Supercomputers are typically huge and expensive, and they take an awful lot of power to run. Looking for a cheaper way allow developers to build and test high performance computer system software, the Los Alamos National Laboratory turned to the ubiquitous Raspberry Pi and Australia's BitScope.
The Los Alamos National Laboratory is already home to one of the top 10 supercomputers in the world, the Trinity, but the lab needed a relatively inexpensive and scalable way to accommodate developers and researchers who couldn't get access to large systems for research and development in system software.
"The Raspberry Pi modules let developers figure out how to write this software and get it to work reliably without having a dedicated testbed of the same size, which would cost a quarter billion dollars and use 25 megawatts of electricity," said LANL's Gary Glider.

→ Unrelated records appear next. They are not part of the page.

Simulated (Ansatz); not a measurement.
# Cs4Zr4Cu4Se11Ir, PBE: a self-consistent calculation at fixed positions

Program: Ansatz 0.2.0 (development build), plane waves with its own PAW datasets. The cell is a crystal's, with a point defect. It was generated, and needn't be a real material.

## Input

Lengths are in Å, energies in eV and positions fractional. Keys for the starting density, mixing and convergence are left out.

The BitScope solution was designed and built in under 3 months and features 750 nodes made up of five BitScope rack mount modules. Each Pi rocks a 64-bit, 1.2 GHz quad-core ARM processor, and the 150 mini computers in each of the modules combine to offer up to 3,000 available cores as a parallel testbed for developers and researchers to design and test system software before launching it on larger systems like Trinity.
The setup estimated to cost less than US$150 per node and runs at under 5 W per node. As well as system software development, the cluster could also find use in sensor network simulations, high performance networking research and the internet of things.
The BitScope Cluster Modules are expected to go on sale early next year.